By Arshin Adib-Moghaddam (for Safe Democracy)
Arshin Adib-Moghaddam considers that instead of attempting to excavate the true, eternal essence of Islam, it is worthwile to comprehend the expanding discourses about it within specific ideational situations. This is what he believes is the real challenge posed by Islam. Adib-Moghaddam also illustrates how two transnational Islamic spaces have created a cognitive divide in which the rational majority suffers: “East” by neo-fundamentalist movement and “West”, by neo-conservative strategists. He notes that Bali, Madrid, London, New York, Baghdad, Kabul, Najaf and the Palestinian territories have been caught in the cross-fire of this divide.

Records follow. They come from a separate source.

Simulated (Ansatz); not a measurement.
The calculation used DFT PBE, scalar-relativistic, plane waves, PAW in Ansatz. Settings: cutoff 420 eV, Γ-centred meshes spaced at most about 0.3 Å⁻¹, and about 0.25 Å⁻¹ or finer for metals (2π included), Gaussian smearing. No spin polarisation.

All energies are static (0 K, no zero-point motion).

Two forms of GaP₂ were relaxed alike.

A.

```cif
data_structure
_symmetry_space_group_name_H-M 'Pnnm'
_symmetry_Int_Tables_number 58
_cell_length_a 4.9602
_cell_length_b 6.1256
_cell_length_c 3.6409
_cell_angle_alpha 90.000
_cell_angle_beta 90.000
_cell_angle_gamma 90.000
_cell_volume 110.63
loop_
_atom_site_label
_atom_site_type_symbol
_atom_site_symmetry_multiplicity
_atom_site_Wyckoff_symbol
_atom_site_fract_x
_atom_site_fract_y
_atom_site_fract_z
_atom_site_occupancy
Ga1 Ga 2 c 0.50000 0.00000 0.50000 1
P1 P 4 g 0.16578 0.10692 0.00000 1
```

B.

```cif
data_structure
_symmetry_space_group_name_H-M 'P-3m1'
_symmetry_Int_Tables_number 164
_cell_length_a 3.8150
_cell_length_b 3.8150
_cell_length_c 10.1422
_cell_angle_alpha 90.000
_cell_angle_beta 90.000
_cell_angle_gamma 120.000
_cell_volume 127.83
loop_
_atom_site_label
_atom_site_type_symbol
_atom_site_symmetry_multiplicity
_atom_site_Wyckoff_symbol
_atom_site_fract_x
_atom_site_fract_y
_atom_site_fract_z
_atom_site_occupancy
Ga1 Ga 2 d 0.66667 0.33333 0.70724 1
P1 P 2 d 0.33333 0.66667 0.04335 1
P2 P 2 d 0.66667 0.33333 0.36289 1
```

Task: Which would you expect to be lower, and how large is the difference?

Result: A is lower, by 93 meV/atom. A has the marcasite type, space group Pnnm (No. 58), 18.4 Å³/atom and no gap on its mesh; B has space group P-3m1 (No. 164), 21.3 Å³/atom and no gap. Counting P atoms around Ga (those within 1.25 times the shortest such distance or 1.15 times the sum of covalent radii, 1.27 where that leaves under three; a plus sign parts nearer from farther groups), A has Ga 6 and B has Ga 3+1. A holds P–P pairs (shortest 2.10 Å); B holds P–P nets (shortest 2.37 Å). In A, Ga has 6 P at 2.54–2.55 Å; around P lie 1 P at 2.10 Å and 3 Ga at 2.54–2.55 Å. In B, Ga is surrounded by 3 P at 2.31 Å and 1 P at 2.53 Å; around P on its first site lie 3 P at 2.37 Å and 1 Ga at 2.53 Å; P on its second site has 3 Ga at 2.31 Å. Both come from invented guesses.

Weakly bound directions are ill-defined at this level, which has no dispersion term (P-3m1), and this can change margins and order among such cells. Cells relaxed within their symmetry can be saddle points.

Arshin Adib-Moghaddam is the author of “The International Politics of the Persian Gulf: A Cultural Genealogy” (Routledge). Educated at Hamburg, American and Cambridge Universities, he teaches International Relations at Oxford University.
ISLAM’S REAL AND IMAGINED CLOSENESS TO EUROPE has made it a densely narrated phenomenon. Not a day passes without news reports about the supposed essence of Islam, its incompatibility with “Western” norms, its infatigability in challenging these norms and its intransigency to embrace them. Yet, since the death of the Prophet Mohammed, and in many ways during his transcendental leadership of the umma, Islam has been differentiated, translated, narrated and, ultimately, transmuted from the realm of spiritual and godly experience into the ideational spaces of empirical reality.
BETTER UNDERSTOOD
Thus, it seems to me, that post-Mohammadian Islam is better understood as the multiplicity of Muslim cultures immanent in that transnational episteme in which they extract themselves and which constitute the existence of the umma. Here lies the omnipresence of Islams, which is not due to Islam’s power to veil everything under one a-historical, sacred canopy, not because Islam’s central tenet, tawhid, or the oneness of god, translates into oneness of the umma; but because Islams are socially engineered, constantly reified and innovatively reinvented. Islams are everywhere not because they embrace everything, but because they come from everywhere, from the Mosque next door to the Islamically legitimated political party.
TRANSNATIONAL EPISTEME
Islam understood in this pluralistic sense is the overall effect that emerges from all these sources: Islam is not a singular system bent on challenging “dar-al harb”, neither is it a cultural and political threat; it is the epithet that denotes a transnational episteme, where different spiritual cultural, religious, socio-economic and political narratives extract themselves.
Due to its central importance for the umma and the wider non-Muslim worlds, that transnational Islamic space is heavily contested: in the “East” by neo-fundamentalist movements, which claim it in its totality, and in the “West” by neo-conservative strategists, who see Muslim lands as the ultimate imperial prize. In between that cognitive divide, the rational majority suffers: in Bali, Madrid, London, New York and more disastrously (in terms of quantitative material destruction and human deaths) in Baghdad, Kabul, Najaf or the occupied territories of Palestine.
POLITICAL IDEOLOGY
However, how much of this can be explained by recurring to the Quran? How much in terms of Islam’s attitude towards this and that? It seems to me that in order to understand contemporary developments within Muslim societies, it may be rather more satisfying analytically to appreciate Islam’s immanent plurality. The questions that we should address then are not: How does Islam legitimate war? How does it sanction political violence? How does it treat women? But rather: In a specific cultural, socio-economic and political context, how do Islams extract themselves? How do different societal settings make possible the discourses about Islam, how do they inhibit its powers? How is Islam metamorphosed into political ideology?
In short, rather than attempting to excavate the true, eternal essence of Islam, we may be better advised to comprehend the expanding discourses about it within specific ideational situations. To my mind, this is the real challenge that Islam poses.